Unesco has designated 17 buildings by the French-Swiss architect Le Corbusier (Charles-Édouard Jeanneret-Gris) as World Heritage Sites. The decision was announced by the world heritage committee of the United Nations cultural committee, which met last week in Istanbul for its 40th session. The conference was suspended on Saturday during the attempted military coup in the city, but resumed on 17 July.
Le Corbusier’s Complexe du Capitole in Chandigarh in India; the National Museum of Western Art in Tokyo, Japan; the House of Dr Curutchet in La Plata, Argentina; and the Unité d'habitation residential housing block in Marseille, France, are among the designated landmarks. The architect’s trademark concrete, iron and glass structures are a “testimonial to the invention of a new architectural language that made a break with the past”, Unesco says in a statement.
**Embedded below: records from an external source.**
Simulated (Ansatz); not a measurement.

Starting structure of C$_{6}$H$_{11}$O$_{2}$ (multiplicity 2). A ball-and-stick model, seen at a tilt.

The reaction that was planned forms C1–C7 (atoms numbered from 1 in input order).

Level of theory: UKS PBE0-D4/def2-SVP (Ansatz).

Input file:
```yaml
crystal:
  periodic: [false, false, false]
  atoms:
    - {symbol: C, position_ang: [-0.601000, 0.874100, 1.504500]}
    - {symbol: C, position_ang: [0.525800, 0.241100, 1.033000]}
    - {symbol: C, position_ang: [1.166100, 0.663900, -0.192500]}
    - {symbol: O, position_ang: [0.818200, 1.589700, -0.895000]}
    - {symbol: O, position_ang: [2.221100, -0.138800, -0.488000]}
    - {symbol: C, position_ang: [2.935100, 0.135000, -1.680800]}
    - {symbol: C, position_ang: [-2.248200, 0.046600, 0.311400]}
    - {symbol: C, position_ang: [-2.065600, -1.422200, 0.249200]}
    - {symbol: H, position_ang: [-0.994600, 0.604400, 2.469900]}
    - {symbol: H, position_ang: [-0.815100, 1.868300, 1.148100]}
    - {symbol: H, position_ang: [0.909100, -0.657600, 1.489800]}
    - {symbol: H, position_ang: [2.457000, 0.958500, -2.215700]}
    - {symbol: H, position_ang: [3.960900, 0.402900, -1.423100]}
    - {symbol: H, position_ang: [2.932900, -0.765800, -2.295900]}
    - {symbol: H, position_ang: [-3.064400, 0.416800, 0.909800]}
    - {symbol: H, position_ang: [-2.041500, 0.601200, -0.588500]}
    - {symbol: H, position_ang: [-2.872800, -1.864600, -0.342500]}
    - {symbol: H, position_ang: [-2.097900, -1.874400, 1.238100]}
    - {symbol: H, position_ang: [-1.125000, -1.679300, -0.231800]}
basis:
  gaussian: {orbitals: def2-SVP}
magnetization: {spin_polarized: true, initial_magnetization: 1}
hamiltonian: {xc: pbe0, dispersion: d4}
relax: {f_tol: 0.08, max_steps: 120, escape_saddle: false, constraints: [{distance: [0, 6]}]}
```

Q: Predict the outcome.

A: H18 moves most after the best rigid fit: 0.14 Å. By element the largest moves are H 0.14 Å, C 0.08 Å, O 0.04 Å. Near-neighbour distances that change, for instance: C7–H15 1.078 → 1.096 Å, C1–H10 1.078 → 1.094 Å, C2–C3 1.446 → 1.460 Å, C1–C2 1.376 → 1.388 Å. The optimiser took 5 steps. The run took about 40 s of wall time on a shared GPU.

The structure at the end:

The Antigua Naval Dockyard and related archaeological sites in Barbuda in the Eastern Caribbean; Oscar Niemeyer’s Pampulha Modern Ensemble, created in 1940 at Belo Horizonte in Brazil; and the Khangchendzonga National Park in the Himalayan range of northern India were also named World Heritage Sites.
Meanwhile, five World Heritage Sites in Libya, including the archaeological site of Cyrene, were placed by Unesco on its list of World Heritage in Danger because of the ongoing conflict in the beleaguered north African country.